University students seek to establish a statewide corps that would be linked to the energy industry. But the effort is raising controversy.

April 09, 2006|Jennifer Byrd | Associated Press Writer

CHEYENNE, Wyo. — Open spaces. Snowcapped mountains. Beautiful scenery.

Wyoming's attractions draw plenty of young people who want to work outdoors during the summer, especially those who participate in conservation corps programs -- service groups hired to work on community and public-land improvement projects.

But most of those young people aren't coming from Wyoming. Conservation corps from Utah, Montana and Colorado have all done projects in Wyoming because Wyoming has no corps of its own.

Students at the University of Wyoming and a state lawmaker want to change that, but their approach has generated some controversy.

Wyoming law student Nicholas Agopian and state Sen. Kit Jennings (R-Casper) want to see a tie between the corps and the energy industry, saying the recent boom provides ample opportunity for reclamation projects the corps could work on. Both say the program could influence the next generation of miners and petroleum engineers on environmental concerns.

But people involved with conservation corps elsewhere have warned against that tie.

Jono McKinney, executive director of the Montana Conservation Corps, said it was important to think of conservation corps as youth development programs, not cheap labor.

"If the energy sector that is supporting this sees it as workforce and youth development, that is good," McKinney said. "But if they see it as a cheap way to fix some of their messes, I think it will backfire."

Matt Ferris, special projects coordinator for the National Assn. of Service and Conservation Corps, echoed McKinney's concerns.

"If it's something the corporation is trying to do to escape its responsibility, that's not a good thing," Ferris said. "But if it's something the corporation is trying to do to be responsible and to involve youth by giving them work skills and a sense of accomplishment, then that's a good thing."

That's exactly what Agopian, who worked for the Montana Conservation Corps in 2001 after graduating from the University of Montana, wants to achieve. He said the corps was an excellent tool for instilling a community service ethic in young people.

"I'm a great example of this," Agopian said. "I didn't have much experience doing community service work before doing the program. Since then, I've been involved with several other nonprofit organizations, and I'm back wanting to create this program for the state because I think it's such a great program."

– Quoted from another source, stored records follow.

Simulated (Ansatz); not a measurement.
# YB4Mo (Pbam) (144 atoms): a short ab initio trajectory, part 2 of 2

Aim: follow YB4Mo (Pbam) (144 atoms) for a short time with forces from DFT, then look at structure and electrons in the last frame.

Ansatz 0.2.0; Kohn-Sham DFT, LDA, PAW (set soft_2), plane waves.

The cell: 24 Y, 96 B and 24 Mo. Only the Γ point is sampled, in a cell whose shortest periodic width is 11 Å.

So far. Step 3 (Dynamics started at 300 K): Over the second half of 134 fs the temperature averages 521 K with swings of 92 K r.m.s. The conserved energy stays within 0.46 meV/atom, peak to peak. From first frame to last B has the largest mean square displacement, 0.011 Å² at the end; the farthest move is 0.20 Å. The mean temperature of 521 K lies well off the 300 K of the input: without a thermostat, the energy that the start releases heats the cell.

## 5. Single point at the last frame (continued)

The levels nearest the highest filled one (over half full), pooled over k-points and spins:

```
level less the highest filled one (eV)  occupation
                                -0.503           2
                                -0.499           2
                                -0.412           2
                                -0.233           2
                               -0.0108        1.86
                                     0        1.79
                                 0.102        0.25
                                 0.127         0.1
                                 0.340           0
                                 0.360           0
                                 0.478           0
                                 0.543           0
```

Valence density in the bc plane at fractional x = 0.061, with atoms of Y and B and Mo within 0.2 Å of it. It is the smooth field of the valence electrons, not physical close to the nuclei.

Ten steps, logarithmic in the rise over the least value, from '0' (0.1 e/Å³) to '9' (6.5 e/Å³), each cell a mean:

Jennings said such a program would put "a streak of green" into future energy industry professionals. He wants to get them thinking about the effect drilling has on the surface of the land.

"Sometimes we get tunnel vision on what our job is, and if your job is to go get that energy out of the ground and make money, sometimes you forget about the guy that lives on the surface," Jennings said.

Agopian, fellow law student Matt Kelly and Robyn Paulekas, program advisor at the University of Wyoming's Center for Volunteer Service, wrote the proposal to create the corps, which received backing from the student government.

It would be different from other volunteer opportunities the university offers because it's focused primarily on the environment, Paulekas said.

"One of the goals for this is for people to come away with a bigger connection to Wyoming and know what it's about to be from Wyoming," Paulekas said. "When you're working hard all day to improve a place, you kind of love it a little more."

Whether it's in the oil and gas fields or elsewhere, there is a need.

Bill Oliver, trail and wilderness backcountry manager at the Shoshone National Forest, said corps volunteers had been helpful on projects that didn't require a lot of movement throughout the forest. He worked with the Montana corps last year and said he thought there would be enough work statewide to support a new Wyoming corps.

"Our conditions are pretty extreme up here, but I think they're good programs," Oliver said.

McKinney said the Montana corps had completed several projects in Wyoming, including work in the Shoshone, at Devil's Tower and in Grand Teton National Park. The group has also worked extensively throughout Yellowstone National Park, which is partially in Montana.

After completing the program, Paulekas and Agopian said, students would receive money from the federal government that would help pay for their education.

And even McKinney said the Wyoming approach of involving energy companies could be an innovative way to keep the corps going. "Corps are not cheap programs," McKinney said. "If you get energy industry behind it for the right reasons, I think it could be a sustainable model to keep a corps going."

Ferris said there was a short track record of conservation corps working with corporations nationwide, but he would like to see an increase in this trend.

For now, the program will have to wait. The Legislature rejected Jennings' attempt to provide about $330,000 in start-up funding. Agopian is looking at other sources of funding and still hopes to have crews out working by the summer of 2007.

"Our legislation failed, and that's how it works sometimes," Agopian said. "We're just going to try to keep to our timeline as it stands."